A Freakonomics podcast reports on the 1971 Stanford Prison Experiment, in which consenting adults were temporarily deprived of their social structure. They were imprisoned in a fake prison as inmates or guards, with such vicious and inhumane results that a two-week experiment had to be canceled after six days. The findings remind me of the prison abuse at Abu Ghraib.
But here is where it gets interesting. The podcast goes on to compare that prison study from 40 years ago to Sleep No More, a play currently running in New York City. After voluntarily parting with their wallets, purses and cell phones and promising to wear masks and not talk, theatergoers mingle among mute actors and elaborate props on six floors of a former warehouse. This is the DIY present-day experiment in social behavior.
There are many examples of removing of people from their usual and customary surroundings, both in fiction and real life. Violent examples include William Golding’s Lord of the Flies, and the lynch mob. These are the most dramatic social paradigm shifts. They are potent snapshots in a continuum of rudimentary social structure that – like a magnifying glass in sunlight – can motivate a mob to consider murder.

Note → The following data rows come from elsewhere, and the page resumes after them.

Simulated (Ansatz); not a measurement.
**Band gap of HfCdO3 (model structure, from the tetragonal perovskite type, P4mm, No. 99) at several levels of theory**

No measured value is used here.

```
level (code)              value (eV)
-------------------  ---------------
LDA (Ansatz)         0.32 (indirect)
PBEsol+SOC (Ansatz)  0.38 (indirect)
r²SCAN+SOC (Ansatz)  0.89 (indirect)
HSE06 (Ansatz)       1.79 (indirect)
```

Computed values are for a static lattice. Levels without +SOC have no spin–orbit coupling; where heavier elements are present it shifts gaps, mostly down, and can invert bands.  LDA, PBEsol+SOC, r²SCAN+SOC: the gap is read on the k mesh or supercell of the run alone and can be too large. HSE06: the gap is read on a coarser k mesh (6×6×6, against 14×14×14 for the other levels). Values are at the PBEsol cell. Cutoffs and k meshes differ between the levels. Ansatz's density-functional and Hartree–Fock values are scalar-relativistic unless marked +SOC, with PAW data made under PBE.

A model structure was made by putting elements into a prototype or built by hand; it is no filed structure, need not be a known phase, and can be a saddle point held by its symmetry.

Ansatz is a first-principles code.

We practice less violent context removal on an individual basis all the time. Besides attending Sleep No More in the warehouse, we do such things as experiencing abstract art, science fiction, and exotic travel.
The behavior of humans who are the most social of mammals is largely dependent on context. Profound change in social context is what motivational trainers call “breaking the mold”. I will give an example: Psychological studies demonstrate that people are far less persuaded to quit smoking after reading warning labels than they are when severe smoking restrictions make them feel like social pariahs.
When you break the mold by going outside your familiar social environment, or re-cast your identity even temporarily by wearing a mask or Halloween costume, you often make startling revelations and discover a different person.